Monitoring

For each PostgreSQL instance, the operator provides an exporter of metrics for Prometheus via HTTP, on port 9187. The operator comes with a predefined set of metrics, as well as a highly configurable and customizable system to define additional queries via one or more ConfigMap objects - and, future versions, Secret too.

The exporter can be accessed as follows:

curl http://<pod ip>:9187/metrics

All monitoring queries are:

  • transactionally atomic (one transaction per query)
  • executed with the pg_monitor role

Please refer to the "Default roles" section in PostgreSQL documentation for details on the pg_monitor role.

User defined metrics

Users will be able to define metrics through the available interface that the operator provides. This interface is currently in beta state and only supports definition of custom queries as ConfigMap and Secret objects using a YAML file that is inspired by the queries.yaml file of the PostgreSQL Prometheus Exporter.

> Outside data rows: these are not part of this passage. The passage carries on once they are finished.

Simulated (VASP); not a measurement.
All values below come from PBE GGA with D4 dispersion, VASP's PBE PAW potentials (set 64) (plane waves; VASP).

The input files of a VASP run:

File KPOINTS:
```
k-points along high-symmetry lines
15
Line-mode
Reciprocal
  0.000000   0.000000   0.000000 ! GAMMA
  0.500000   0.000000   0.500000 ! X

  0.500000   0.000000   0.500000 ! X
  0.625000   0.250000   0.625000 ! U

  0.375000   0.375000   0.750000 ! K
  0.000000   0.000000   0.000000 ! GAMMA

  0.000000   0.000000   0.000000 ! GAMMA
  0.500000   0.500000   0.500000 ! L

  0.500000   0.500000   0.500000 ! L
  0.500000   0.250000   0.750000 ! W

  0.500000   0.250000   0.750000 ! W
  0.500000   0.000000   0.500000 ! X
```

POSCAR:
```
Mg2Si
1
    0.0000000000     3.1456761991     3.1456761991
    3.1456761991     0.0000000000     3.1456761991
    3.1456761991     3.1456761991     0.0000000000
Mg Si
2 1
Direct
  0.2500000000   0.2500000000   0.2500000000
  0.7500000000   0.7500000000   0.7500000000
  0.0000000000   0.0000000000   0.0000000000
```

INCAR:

Queries must be defined in a ConfigMap to be referenced in the monitoring section of the Cluster definition, as in the following example:

apiVersion: postgresql.k8s.enterprisedb.io/v1
kind: Cluster
metadata:
  name: cluster-example
spec:
  instances: 3

  storage:
    size: 1Gi

  monitoring:
    customQueriesConfigMap:
      - name: example-monitoring
        key: custom-queries

Specifically, the monitoring section looks for an array with the name customQueriesConfigMap, which, as the name suggests, needs a list of ConfigMap key references to be used as the source of custom queries.

For example:

---
apiVersion: v1
kind: ConfigMap
metadata:
  namespace: default
  name: example-monitoring
data:
  custom-queries: |
    pg_replication:
      query: "SELECT CASE WHEN NOT pg_is_in_recovery()
              THEN 0
              ELSE GREATEST (0,
                EXTRACT(EPOCH FROM (now() - pg_last_xact_replay_timestamp())))
              END AS lag"
      primary: true
      metrics:
        - lag:
            usage: "GAUGE"
            description: "Replication lag behind primary in seconds"

The object must have a name and be in the same namespace as the Cluster. Note that the above query will be executed on the primary node, with the following output.

# HELP custom_pg_replication_lag Replication lag behind primary in seconds
# TYPE custom_pg_replication_lag gauge
custom_pg_replication_lag 0

This framework enables the definition of custom metrics to monitor the database or the application inside the PostgreSQL cluster.